## 3.2 Problem Description

The optimization objective of low-light image enhancement is to input two sets of images (low-light image, normal-light image) using a neural network algorithm to learn the mapping relationship from the low-light image to the normal-light image, which can be expressed by the following equation:

$$\begin{array}{c}{I}^{{\prime }}=F\left({I}_{low},{I}_{normal}\right)\#\left(3-1\right)\end{array}$$

where \({I}^{{\prime }}\) denotes the image after enhancement, \(F\left(\cdot \right)\) denotes the corresponding low-light enhancement neural network, \({I}_{low}\) denotes the low-light image, and \({I}_{normal}\) denotes the normal-light image. there are various representations of \(F\left(\cdot \right)\) to achieve the enhancement of low-light images, such as the histogram equalization method based on traditional histogram equalization method HE of digital image processing algorithms [15], methods based on Retinex model [2, 5–9], etc. In this paper, the main recovery using Retinex model is divided into three main stages, which are image decomposition (Decomposition), illumination map enhancement (Illumination), reflection map recovery (Reflectance), and restoration of the image. In the Decomposition stage, the input image is decomposed into Illumination and Reflectance maps for subsequent processing.

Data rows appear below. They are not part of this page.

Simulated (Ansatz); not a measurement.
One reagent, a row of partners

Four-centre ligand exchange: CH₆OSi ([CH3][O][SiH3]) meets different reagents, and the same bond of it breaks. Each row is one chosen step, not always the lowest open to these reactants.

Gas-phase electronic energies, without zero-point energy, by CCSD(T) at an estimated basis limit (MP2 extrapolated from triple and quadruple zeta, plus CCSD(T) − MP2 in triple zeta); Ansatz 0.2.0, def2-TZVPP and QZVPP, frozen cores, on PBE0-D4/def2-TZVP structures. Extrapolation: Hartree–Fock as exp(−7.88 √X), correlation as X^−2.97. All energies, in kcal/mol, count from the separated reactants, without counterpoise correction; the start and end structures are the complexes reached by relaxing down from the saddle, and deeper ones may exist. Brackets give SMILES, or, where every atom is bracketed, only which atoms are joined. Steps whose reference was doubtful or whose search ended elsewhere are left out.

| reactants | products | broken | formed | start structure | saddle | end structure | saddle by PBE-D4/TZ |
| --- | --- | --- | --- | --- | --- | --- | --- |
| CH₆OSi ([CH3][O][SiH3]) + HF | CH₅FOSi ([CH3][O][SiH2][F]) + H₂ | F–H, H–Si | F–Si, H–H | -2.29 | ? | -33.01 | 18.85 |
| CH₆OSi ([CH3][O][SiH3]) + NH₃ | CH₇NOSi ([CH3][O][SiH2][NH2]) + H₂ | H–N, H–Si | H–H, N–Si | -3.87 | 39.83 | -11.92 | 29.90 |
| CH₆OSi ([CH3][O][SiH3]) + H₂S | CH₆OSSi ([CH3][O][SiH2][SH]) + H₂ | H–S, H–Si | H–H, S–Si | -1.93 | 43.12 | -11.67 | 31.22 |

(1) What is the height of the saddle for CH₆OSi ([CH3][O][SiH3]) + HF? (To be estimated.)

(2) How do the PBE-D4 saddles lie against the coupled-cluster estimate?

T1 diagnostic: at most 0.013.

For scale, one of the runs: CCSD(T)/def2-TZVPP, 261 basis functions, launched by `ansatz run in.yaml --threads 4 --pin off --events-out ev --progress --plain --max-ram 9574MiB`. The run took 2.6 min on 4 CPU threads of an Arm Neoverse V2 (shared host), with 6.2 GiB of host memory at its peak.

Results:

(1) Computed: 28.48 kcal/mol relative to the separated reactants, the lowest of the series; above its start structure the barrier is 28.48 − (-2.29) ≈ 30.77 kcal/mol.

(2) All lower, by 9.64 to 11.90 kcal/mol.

$$\begin{array}{c}I,R={F}_{decom}\left({I}_{in}\right)\#\left(3-2\right)\end{array}$$

where \(I\) denotes the illumination map, which reflects the different brightness details of the image in different areas. \(R\) denotes the reflection map, which reflects the contour details of different parts of the image after removing the brightness representation.\({F}_{decom}\left(\cdot \right)\) denotes the decomposition network, and \({I}_{in}\) denotes the input image. The input image is decomposed into illumination map and reflection map by Decomposition, and the illumination map and reflection map are processed separately. The decomposition process requires the use of loss function optimization, which is generally used to optimize the MSE loss function and derive the minimum value of the loss function. The formula is expressed as follows.

$$\begin{array}{c}{L}_{mse}={‖\widehat{I}-{I}_{p}‖}_{2}^{2}\#\left(3-3\right)\end{array}$$

where \(\widehat{\text{I}}\) denotes the normal-light image, \({\text{I}}_{\text{p}}\) denotes the predicted image. Assuming that the parameters of the k-th layer are \({W}^{\left(k\right)}\) and \({b}^{\left(k\right)}\), the final optimization objective is

$$\begin{array}{c}Loss={min}\left(0,\frac{\partial {L}_{mse}}{\partial {W}^{\left(k\right)}}\right)\#\left(3-4\right)\end{array}$$

where \({\text{W}}^{\left(\text{k}\right)}\) denotes the weight of model, and \({\text{b}}^{\left(\text{k}\right)}\) denotes the bias of model.

For the Illumination stage, the illumination maps decomposed from low-light images and normal illumination are input separately, and the enhanced illumination maps are obtained after network optimization enhancement to learn the luminance mapping relationship from low-light illumination maps to normal illumination maps. The formula is expressed as.

$$\begin{array}{c}{I}_{illum}={F}_{illum}\left({I}_{low},{I}_{normal}\right)\#\left(3-5\right)\end{array}$$

where \({I}_{illum}\) denotes the enhanced illumination map, \({I}_{low}\) denotes the illumination map obtained by decomposing the low-illumination image, and \({I}_{normal}\) denotes the illumination map obtained by decomposing the normal-illumination image, \({F}_{illum}\left(\cdot \right)\) denotes the network of the enhanced illumination map, which will accept illuminance maps under low light conditions and illuminance maps under normal light conditions to produce enhanced illuminance maps under low light conditions. The loss function is also used for optimization.

At the same time, the reflectance map obtained from the low-light image and normal light decomposition are input in the Reflectance stage respectively, and the information of the low-light reflectance map, including details and edges, is recovered by the neural network. The formula is expressed as.

$$\begin{array}{c}{R}_{reflect}={F}_{reflect}\left({R}_{low},{R}_{normal}\right)\#\left(3-6\right)\end{array}$$

where \({R}_{reflect}\) denotes the recovered reflectance map, \({R}_{low}\) denotes the reflectance map obtained by decomposing the low-light image, and \({R}_{normal}\) denotes the reflectance map obtained by decomposing the normal-light image, \({F}_{reflect}\left(\cdot \right)\) denotes the network to recover the reflectance map, which will accept reflection maps under low light conditions and reflection maps under normal light conditions to produce enhanced reflection maps under low light conditions. The loss function is also used for optimization. Finally, the outputs of Illumination and Reflectance stages are fused to obtain.

$$\begin{array}{c}{I}_{out}={I}_{illum}\cdot {R}_{reflect}\#\left(3-7\right)\end{array}$$

Low-light image enhancement optimizes the brightness of the image by decomposing the image into illumination map and reflection map to achieve the decoupling effect, brightness enhancement of the illumination map to achieve the recovery of the brightness of the original image, and recovery of the reflection map to avoid the introduction of excess noise.